Every inventor invents in his or her own special way, but there are certain steps that can help.
1) FIGURE OUT THE PROBLEM!
Inventors are motivated by things that don’t work. imagine that your pencil keeps slipping out of your hand. You think you can invent a better pencil. Figure out the problem. Is the pencil too narrow? Is the paint to slippery. Think about what might improve the pencil so that the problem is erased (no pun intended). Write your ideas down in a notebook.
2) DO YOUR RESEARCH!
Gather as much information as possible on the problem. Are pencils narrow to save on the amount of wood used in their construction? The more you know, the better the solution. If you would like to sell your pencil invention, ask friends and family if they would buy it and how much they’d be willing to pay for it.
3) DOES THE PROBLEM ALREADY HAVE A SOLUTION?
Go to your country’s Patent Office website (in Canada, the Canadian Intellectual Property Office) to do a search of patents to find out if someone has already invented a solution to the problem. If an invention for an improved pencil already exists, you can design something that you think will work even better to solve the problem.
4) WHAT WILL YOUR INVENTION DO?
Figure out what will make your invention special, and the characteristics in the final design that will enable the invention to do what you want it too do. For example, a new style of pencil with ridges may be easier to hold or a fatter pencil might be easier to find in a pencil box. Number them in order of importance. Focus on meeting the highest ranking ones.
5) LET YOUR IMAGINATION GO!
Brainstorm as many ideas to solve the problem of as possible. Next, turn these ideas into designs. Draw them in your note book. No matter how bizarre or unrealistic a design may seem, make sure to make sure to include it. Although a design may seem impossible, it might inspire a realistic solution.
6) NARROW IT DOWN!
Analyze your designs based on cost – how much will each cost to make, efficiency – how easy will each be to make , and other factors such as appeal for the intended user – how many people will like it. Choose a design and prepare working drawings. Working drawings feature 2-3 different views. Draw the views to scale, and write the actual dimensions on the scaled image. Also, think about the best materials to use.
7) MAKE IT REAL!
Make a prototype (model) based on your working drawings. Figure out how you can use existing materials that you may already have for the prototype. Once you’ve completed your prototype, experiment with it.

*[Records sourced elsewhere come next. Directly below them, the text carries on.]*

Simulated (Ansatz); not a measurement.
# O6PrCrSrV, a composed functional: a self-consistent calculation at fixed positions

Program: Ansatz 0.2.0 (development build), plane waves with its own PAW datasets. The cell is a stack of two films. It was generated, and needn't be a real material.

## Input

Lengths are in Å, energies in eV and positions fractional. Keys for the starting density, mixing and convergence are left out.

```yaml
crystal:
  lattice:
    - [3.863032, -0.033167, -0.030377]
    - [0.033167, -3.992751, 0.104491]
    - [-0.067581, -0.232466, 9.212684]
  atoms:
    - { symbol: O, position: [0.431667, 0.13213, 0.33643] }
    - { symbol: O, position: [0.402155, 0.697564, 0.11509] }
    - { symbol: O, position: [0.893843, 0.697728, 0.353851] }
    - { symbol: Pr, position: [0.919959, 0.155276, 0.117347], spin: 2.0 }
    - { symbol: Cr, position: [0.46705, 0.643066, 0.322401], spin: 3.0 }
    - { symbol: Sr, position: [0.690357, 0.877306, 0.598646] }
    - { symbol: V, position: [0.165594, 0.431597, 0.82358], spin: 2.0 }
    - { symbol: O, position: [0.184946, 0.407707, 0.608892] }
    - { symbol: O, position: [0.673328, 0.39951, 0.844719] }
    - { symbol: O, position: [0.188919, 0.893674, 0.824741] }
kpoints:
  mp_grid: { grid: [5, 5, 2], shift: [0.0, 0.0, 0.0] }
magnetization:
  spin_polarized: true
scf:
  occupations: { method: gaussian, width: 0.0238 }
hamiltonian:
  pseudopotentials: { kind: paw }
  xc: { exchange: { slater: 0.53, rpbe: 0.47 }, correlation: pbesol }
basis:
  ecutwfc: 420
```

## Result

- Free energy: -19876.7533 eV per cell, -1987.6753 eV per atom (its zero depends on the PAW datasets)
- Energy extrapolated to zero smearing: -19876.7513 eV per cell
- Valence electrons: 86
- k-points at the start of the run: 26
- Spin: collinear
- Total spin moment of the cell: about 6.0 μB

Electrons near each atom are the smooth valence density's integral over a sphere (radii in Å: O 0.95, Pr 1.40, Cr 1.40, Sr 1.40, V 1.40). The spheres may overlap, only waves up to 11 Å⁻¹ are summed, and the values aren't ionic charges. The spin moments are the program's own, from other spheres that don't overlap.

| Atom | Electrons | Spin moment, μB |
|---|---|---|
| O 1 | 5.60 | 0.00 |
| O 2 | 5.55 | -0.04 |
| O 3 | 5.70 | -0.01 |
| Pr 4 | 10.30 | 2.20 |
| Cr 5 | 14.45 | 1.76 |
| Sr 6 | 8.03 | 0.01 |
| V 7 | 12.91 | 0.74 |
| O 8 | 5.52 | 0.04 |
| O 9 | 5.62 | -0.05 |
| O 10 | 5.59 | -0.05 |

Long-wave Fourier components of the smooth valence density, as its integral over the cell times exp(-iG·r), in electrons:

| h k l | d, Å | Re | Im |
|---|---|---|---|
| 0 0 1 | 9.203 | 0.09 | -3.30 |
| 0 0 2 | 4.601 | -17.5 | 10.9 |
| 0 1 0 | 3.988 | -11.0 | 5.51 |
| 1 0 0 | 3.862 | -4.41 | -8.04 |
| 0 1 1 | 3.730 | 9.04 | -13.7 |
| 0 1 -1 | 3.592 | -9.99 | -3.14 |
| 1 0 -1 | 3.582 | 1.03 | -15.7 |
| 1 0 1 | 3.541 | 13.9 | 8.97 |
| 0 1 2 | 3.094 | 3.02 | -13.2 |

8) GIVE YOUR INVENTION A NAME!
Have fun. You can name it to describe what the invention does – like “Chubby Pencil”, or name it after yourself, a friend, your mom, or you can just make the name up. Make it memorable.
9) PROTECT YOUR IDEA!
Patents and trademarks are granted by the government, and give owners the right to be the only maker and seller of the invention for a specific time period. Avoid patenting an invention until you know that you will be able to sell it since it costs a lot of money to apply for and receive a patent.
10) FINE TUNING IT!
Perfect the look of the invention. Often, inventors may need to find a specialist like an industrial designer to help them do this.
If you think that your invention is going to be a hit, it will cost a lot of money to get it ready for future sales. Check out banks for assistance, ask your family or friends if they would like to invest in your invention, shake out all the change in your piggy bank.
12) MAKING MANY COPIES!
Figure out how best to manufacture the invention. Does it have to be made in a factory? Manufacturing involves taking the working drawings, and using them to produce a large quantity of the invention.
13) FIND A CUSTOMER!
After all your hard work, you want to make sure your invention has customers. This stage is called “Branding and Marketing” which includes designing an attractive package, creating advertising, talking to store buyers and potential customers, placing advertisements in newspapers, and more!